SOCCERED TO 'EM
Four soccer articles in one year! Soccer on the cover and three color photos inside (Big D Reduced to Atoms, Sept. 3)! Keep up the good work and maybe the rest of the news media will get the hint. There is only one thing SI has failed to mention: the U.S. national team's recent, incredible 1-0 victory over Poland.
D. W. FLINT
Colorado Springs, Colo.
Finally, a championship team in Philadelphia. It boggles the mind. We are very proud of our Atoms, a great bunch of guys dedicated to their sport and to each other.

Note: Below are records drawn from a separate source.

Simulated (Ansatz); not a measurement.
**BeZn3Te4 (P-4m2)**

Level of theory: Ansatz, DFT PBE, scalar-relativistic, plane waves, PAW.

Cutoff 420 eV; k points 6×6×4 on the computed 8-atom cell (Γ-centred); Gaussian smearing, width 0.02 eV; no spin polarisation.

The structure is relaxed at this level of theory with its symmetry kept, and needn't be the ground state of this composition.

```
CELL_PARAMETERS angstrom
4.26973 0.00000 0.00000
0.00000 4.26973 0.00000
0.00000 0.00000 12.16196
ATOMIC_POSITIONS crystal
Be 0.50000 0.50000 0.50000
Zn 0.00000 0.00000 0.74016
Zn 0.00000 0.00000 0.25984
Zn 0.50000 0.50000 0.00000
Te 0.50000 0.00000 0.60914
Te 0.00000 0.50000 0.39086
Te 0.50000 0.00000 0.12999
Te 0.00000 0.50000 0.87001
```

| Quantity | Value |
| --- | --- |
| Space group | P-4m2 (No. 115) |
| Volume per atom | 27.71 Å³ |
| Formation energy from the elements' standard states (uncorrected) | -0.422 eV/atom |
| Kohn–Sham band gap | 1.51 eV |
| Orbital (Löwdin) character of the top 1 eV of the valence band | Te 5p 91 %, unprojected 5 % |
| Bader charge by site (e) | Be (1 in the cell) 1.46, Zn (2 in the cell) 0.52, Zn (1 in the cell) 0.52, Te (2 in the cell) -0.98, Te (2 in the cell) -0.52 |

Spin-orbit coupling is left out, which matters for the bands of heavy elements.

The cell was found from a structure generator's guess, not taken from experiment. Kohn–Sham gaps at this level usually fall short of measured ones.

Sportsman of the Year? Why not Al Miller? Considering the success he brought to Hartwick College and the fact that his Philadelphia team, which in February of this year had no name, no colors and not all of its players, now has several NASL records, an NASL championship and its Coach of the Year, I can think of no one else who has done so much or come so far in such a short time.
JOAN E. YARTER
I am glad the Dallas Tornado did not win the NASL championship. If it had, Kyle Rote Jr. would have become some kind of god American soccer fans would have to pay homage to. Instead, Philadelphia showed the true building blocks: conditioning, consistency and teamwork. The Atoms have no outstanding individual, just the best pro soccer team in North America.
Next time you publish an article on soccer to be read nationwide, I wish you would get your facts straight. You stated, " Philadelphia became the first expansion team to win a championship in its first year in any American professional sport." The Cincinnati Comets, in their first professional season in the oldest professional soccer league in the U.S. (the American Soccer League) captured the ASL title in 1972. As hard as I searched, I could not find a word about that game in your articles. Now I know how the AFL felt, and like its fans I will complain about unequal time. Only once have I seen anything about the ASL in SI, and that was when you included MVP Ringo Cantillo in FACES IN THE CROWD (NOV. 13).
The 1973 ASL championship game will be held Sept. 8 in either New York or Batimore, depending upon which team wins their semifinal game. The Cincinnati Comets, in only their second year, have already earned a ticket to the final by defeating Cleveland. How about equal time, SI?
?Alas, the Comets failed to make it two in a row. The New York Apollos, from whom they won their 1972 championship, beat them 1-0 in double overtime to regain the title.—ED.
Many thanks to Ron Reid for his Sept. 3 article on Bubba Smith (Setting 'em Up for the Kill). Being a devout Raider fan, I was cheered to read it and I can visualize myself yelling "Kill, Bubba, kill." But right now all I can see is Ray Chester, the best tight end in football, making that key third-down catch in a Baltimore uniform. Nevertheless, the Raiders will be right up there come playoff time, and maybe this year....
BILL ST. ANGELO
Valley Stream, N.Y.
Bubba Smith certainly makes the trade worthwhile for Oakland, but on the Colts' end it is hard to understand it. I question Joe Thomas' ability to control a pro team. Ray Chester is a fine tight end, but with Tom Mitchell (73 receptions in two years) the Colts already had that position well filled. Without Bubba, Baltimore's line is a unit of no-names, and Thomas' trades brought in few linemen. As a matter of fact, a lot of his trades were for draft choices.
GIFT FROM THE INDIANS
After reading your article Murder Ball in a Box (Sept. 3), we took time off from our studies at Syracuse University to journey to the Syracuse War Memorial Coliseum and see our first box lacrosse game. The action was so fast and exciting that one has to wonder why the game hasn't achieved a great deal more popularity. Thanks for introducing us to this stimulating sports experience.